Skip to main content

Getting Started with Keebo Warehouse Optimization for Databricks

Preview

Warehouse Optimization for Databricks is currently in preview. Reach out to Keebo support for access and onboarding.

What Are the Prerequisites?

Before connecting Warehouse Optimization to a Databricks environment, the following prerequisites must be in place:

  • Unity Catalog enabled — The Databricks workspace must have Unity Catalog enabled. Follow the official Databricks documentation if Unity Catalog is not yet enabled.
  • Account Admin and Metastore Admin permissions — The user completing the Databricks configuration phase must be an Account Admin for the Databricks account and a Metastore Admin on the workspaces being connected.
  • Databricks CLI (optional) — Some configuration steps can be completed via the Databricks CLI. If CLI-based setup is preferred, ensure it is installed and authenticated. Refer to the Databricks documentation for installing the CLI and authenticating with OAuth M2M.
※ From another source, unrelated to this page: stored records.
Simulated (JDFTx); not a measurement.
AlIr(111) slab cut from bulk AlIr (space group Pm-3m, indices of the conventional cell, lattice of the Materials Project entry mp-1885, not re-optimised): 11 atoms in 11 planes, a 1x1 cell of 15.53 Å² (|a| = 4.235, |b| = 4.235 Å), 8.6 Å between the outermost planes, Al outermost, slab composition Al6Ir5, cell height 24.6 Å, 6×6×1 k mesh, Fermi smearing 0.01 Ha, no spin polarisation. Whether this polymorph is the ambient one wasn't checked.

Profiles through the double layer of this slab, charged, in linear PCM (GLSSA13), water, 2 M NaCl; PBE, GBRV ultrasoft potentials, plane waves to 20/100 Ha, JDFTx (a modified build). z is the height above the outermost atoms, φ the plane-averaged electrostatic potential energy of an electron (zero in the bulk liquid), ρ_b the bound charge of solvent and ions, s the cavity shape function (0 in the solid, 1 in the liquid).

What Access Does Warehouse Optimization Require?

Warehouse Optimization (KWO) accesses usage metadata through the Databricks REST API and a set of views that read from Databricks system tables. It does not access organization data — every piece of data retrieved serves a specific role in the optimization process.

REST API — real-time access to warehouse state and query history:

  • Warehouse metadata (size, current state)
  • Recent query history (accessed via a read-only view on the system table created during setup)
  • Warehouse configuration updates (to apply optimizations)

System telemetry — imported daily. Keebo accesses system tables in read-only mode via views created during setup:

  • Warehouse events and configuration changes
  • Billable usage
  • Query history

Export volume — KWO writes Parquet files to a Unity Catalog managed volume for batch workload export.

Warehouse permissions — KWO requires CAN_MANAGE on each SQL warehouse selected for optimization. This enables resizing and configuration changes without accessing warehouse data.

For the full permissions breakdown and network configuration details, see Databricks Security Setup.

What Is the Onboarding Process?

Onboarding is a two-phase process. Phase 1 must be completed by a Databricks admin before Phase 2 can begin.

Phase 1 — Databricks Environment Configuration

A Databricks admin configures the environment to grant Warehouse Optimization the access it needs:

  1. Create a Keebo service principal in the Databricks Account Console and generate OAuth credentials.
  2. Assign the service principal the User role on each workspace to connect.
  3. Grant the service principal CAN_MANAGE on each warehouse to optimize.
  4. Create the export volume.
  5. Create usage views that give Keebo read-only access to system table data.
  6. Configure network access if the account uses IP access lists.

At the end of Phase 1, the admin will have collected the credentials and resource identifiers needed for Phase 2. See Phase 1 — Databricks Environment Configuration for step-by-step instructions.

Phase 2 — Keebo Onboarding Wizard

Once Phase 1 is complete, a Keebo admin signs in to the Keebo portal and completes the onboarding wizard:

  1. Enter the service principal credentials (Account ID, Client ID, Client Secret).
  2. Register each workspace by URL.
  3. Register each warehouse by ID.
  4. Verify schema access and run the provided SQL in the Databricks SQL Editor.

See Phase 2 — Keebo Onboarding Wizard for step-by-step instructions.